Several Boulder residents have either made films or appear in them at this year's festival. Close -- who started volunteering for the festival in 2007 -- said that though local filmmakers have work in the festival every year, this year, it's more than usual.

"I don't know how that ended up happening, but I feel honestly like this community is putting out some great filmmakers," she said. "There's an awesome culture here for that, it's a really creative community. We have the Outside Adventure Film School, and Serac and Sender -- so there are these amazing companies here."

"It's always nice to have a lot international films, but... I think there's pride in it," Close said of the local films. "This is Boulder's homegrown Adventure Film Festival."

One of those local filmmakers, Renan Ozturk, had three films selected for showings at the Boulder festival. (The festival travels to several locations: France, Chile, Australia and Asheville, N.C.) Ozturk's "Living the Dream 2" is an unexpected sequel to "Living the Dream," which was a fun day-in-the-life short about living and climbing (and skateboarding to a climb) in Boulder and Eldorado Canyon. The sequel, however, is about his recovery from a serious skiing accident that left him with two fractured vertebra in his neck and a fractured skull.

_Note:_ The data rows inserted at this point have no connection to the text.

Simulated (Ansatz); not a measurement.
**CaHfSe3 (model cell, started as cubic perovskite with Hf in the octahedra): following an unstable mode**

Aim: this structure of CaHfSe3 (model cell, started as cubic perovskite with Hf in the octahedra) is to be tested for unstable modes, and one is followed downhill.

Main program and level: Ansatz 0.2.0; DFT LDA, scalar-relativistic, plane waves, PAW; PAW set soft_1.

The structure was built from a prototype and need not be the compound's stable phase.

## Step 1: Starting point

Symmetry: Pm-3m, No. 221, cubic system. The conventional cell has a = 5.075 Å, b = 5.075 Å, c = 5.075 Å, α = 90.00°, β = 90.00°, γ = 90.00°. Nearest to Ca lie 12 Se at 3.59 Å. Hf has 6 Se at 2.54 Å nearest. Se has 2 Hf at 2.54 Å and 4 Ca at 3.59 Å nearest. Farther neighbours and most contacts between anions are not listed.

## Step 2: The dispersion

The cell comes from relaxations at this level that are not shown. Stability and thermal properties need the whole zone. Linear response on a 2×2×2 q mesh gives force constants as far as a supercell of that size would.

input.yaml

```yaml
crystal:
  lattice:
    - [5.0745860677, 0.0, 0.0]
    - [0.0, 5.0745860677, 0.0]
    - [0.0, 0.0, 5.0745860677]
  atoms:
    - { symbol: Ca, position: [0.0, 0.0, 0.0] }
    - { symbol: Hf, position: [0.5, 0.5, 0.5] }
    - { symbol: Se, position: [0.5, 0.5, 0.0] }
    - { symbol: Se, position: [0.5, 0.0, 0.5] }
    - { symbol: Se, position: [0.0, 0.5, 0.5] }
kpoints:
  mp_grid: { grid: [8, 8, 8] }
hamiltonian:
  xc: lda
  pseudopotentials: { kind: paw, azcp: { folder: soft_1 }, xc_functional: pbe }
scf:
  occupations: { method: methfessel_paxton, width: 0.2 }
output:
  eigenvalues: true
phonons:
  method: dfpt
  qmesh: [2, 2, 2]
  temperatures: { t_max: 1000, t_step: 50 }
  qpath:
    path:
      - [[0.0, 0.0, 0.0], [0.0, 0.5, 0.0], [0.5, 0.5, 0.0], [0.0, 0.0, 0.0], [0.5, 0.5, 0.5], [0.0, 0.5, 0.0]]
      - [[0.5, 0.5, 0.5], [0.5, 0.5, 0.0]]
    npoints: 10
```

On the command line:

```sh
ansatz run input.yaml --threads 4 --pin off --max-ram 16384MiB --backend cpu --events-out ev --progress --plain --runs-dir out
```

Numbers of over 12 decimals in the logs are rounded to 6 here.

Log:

"It was something creative for me to do while I was recovering," Ozturk said of the sequel. "I wasn't really supposed to be doing anything. That I was even shooting at all was pushing my limits."

In the film, Ozturk removes his neck brace and climbs the First Flatiron.

"I just like to create things on a day-to-day level, and that was part of the recovery process for me -- not only coming back to climbing but back to shooting."

In another locally-made film, "Driven," Boulder cycling advocate Ryan Van Duzer lands his dream job hosting a show for the Travel Channel only to learn his contract includes a stipulation that "was like a dagger through the heart," he said.

He had to drive a car.

"I've chosen my one way of helping the world, and that's riding a bike," he said.

So at the age of 32, Van Duzer tries to learn how to drive -- a manual transmission, since that's what he'll find in many places around the globe. But a lot of the film, which was made by Asha Mevlana, is about why he doesn't drive, Van Duzer said. "Only a little bit of it is me goofing around in the car," he added.

He's been trying to keep whether or not he learned to drive and got a license a secret ahead of the film's premiere at Adventure Film, he said. But he did reveal:

"I did learn, somewhat, how to drive. But I wouldn't trust me behind the wheel."